2 The Fortezza fortress
Inside, Fortezza fortress is like a somewhat overgrown park, perfect for taking a breather in the silence. The whole stronghold dates back to the last quarter of the 16th century and was never overly developed. After all, it was mainly intended to serve as a refuge in times of siege and to be able to take in the city's population at the time of approximately 8,500 souls. A little forest grove with an open-air stage lies behind the entrance. This is the venue of performances taking place as part of the annual Renaissance Festival. You can also visit and walk through several cisterns, the restored interior of a simple mosque and a charming little church from the Venetian period.
3 Café Terraces - Venetian Port
When you leave the Fortezza again, you will see a stately Venetian building right in front of you, which was home to the city’s Archaeological Museum until 2015. This is unfortunately now closed indefinitely. Take a left here, and descend onto the coast road, which runs just above sea-level. If you turn right onto the coast road, you will come by numerous café terraces right above the Aegean Sea, where you can finally enjoy a well-deserved coffee or a cold drink.
Afterwards, continue following this road down to the diminutive Venetian Harbour, considered one of the most beautiful historic ports in all of Greece. The narrow harbour entrance is flanked by a low Venetian lighthouse, and fish tavernas line the entire semicircle of the harbour basin. Don’t hold it against the waiters that they’re sure to call out to you and persuade you to stop by - these 'krachtes' are only doing their job after all.
4 Old Town: Loggia - Odeon Music School
From the south side of the harbour basin, where the cruise ships, including Crete’s last pirate ship, are moored, turn right, back towards the old town. What strikes you immediately is the elegant architecture of the venezianischen Loggia. Today, the State Directorate of Antiquities operates a museum shop there, where you can buy copies of artworks from numerous museums across Greece, including everything from certified replicas of ancient and Byzantine jewellery, to icons and statues in their original size. The museum is happy to ship your larger purchases home...
Now follow Odos Paleologou street, which starts from the front of the Loggia, and then turn straight into the picture-perfect, winding street of Odos Souliou with lots of wonderful little shops. It will take you to Platia Petachaki with the Nerantzes Tzami mosque. Today, it is home to the municipal music school, the Odeon. You might be in luck, there might be a rehearsal going on inside. Then you can simply go in and listen a while.
5 Hot spot - The Historical and Folklore Museum - Rimondi Fountain
Odós Vernardou street, which starts from this mosque, is the city’s hot spot in the evening. Here, you’ll find row on row of typical Rakadika where small live concerts are often held. They start serving good Cretan food at lunchtime.

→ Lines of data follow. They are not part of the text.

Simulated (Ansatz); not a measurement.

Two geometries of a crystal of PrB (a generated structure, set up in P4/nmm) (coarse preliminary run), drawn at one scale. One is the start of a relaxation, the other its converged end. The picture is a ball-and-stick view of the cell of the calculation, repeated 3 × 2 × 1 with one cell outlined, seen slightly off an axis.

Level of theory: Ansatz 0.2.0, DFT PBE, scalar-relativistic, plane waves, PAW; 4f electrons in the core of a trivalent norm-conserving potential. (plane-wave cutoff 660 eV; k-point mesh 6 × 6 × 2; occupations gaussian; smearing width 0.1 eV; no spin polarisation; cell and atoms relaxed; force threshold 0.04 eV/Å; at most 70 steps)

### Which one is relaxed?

AOn this street, you will come to The Historical and Folklore Museum of the city, housed in a 17th-century Venetian Palace. It displays the Cretan way of life and the working world of the 18th and 19th centuries.
A few steps further on in their archaic bakery, the charming Chatzparasko family follow their traditional trade, sadly now threatened with extinction: here they produce strudel dough. The baker takes small, folded balls of dough in his hand, swings them artistically through the air, so that they unravel, and then rolls them out thinly on a large table dusted with flour. You can buy the final product, Kataifi, there and then on site.
Now take a right where the next streets cross and right again after the small Panagia Evangelismou church, which is always open. Now you are in one of the main streets of the old town, the Odos Arabatzoglou. It takes you right onto a tiny square with plenty of cafés and an old, Venetian fountain, the Rimondi Fountain. It was originally covered by a domed structure, which unfortunately fell victim to modern urban planning. It was commissioned by the Venetian noble Alvise Arimondi in 1623.
6 Main Square - City Park
If you now want to dine on fish at the Venetian Harbour, simply go back past the Venetian Loggia and you’ll be there in 200 m; but if you want to slowly make your way back to the bus station, now walk towards the south of the square taking Odos Ethnikis Antistaseos street with its many shops, and you will reach the main square of the city, the Platia 4 Martyron.
The sizeable Four Martyrs Church stands on the square and is well worth a visit. Inside, it is fully embellished with mural paintings in the Byzantine style. The statue of Kostas Giamboudakis, makes for a beautiful photo and a reason for reflection. In 1866 its namesake became the hero of Crete’s freedom. If you position yourself so that you can catch the small minaret in the background of your picture, then you can graphically demonstrate to your friends back home what he was fighting against: Ottoman foreign rule.
Now turn left on the Platia, and walk along the main road, Igoumenou Gavriil, another 600 m past the secluded city park until you reach the bus station.
Museums of Crete
The Archaeological Museum of Rethymno
The city's old Archaeological Museum at the entrance to the Fortezza was closed in 2015. A new one is being planned, but is unlikely to become reality before 2022. In the meantime, some exemplary items of particular significance from the extensive collection are on display in the former Roman Catholic church of San Francesco. The exhibition may be small, but it has been lovingly arranged. It takes about 10-15 minutes to walk around.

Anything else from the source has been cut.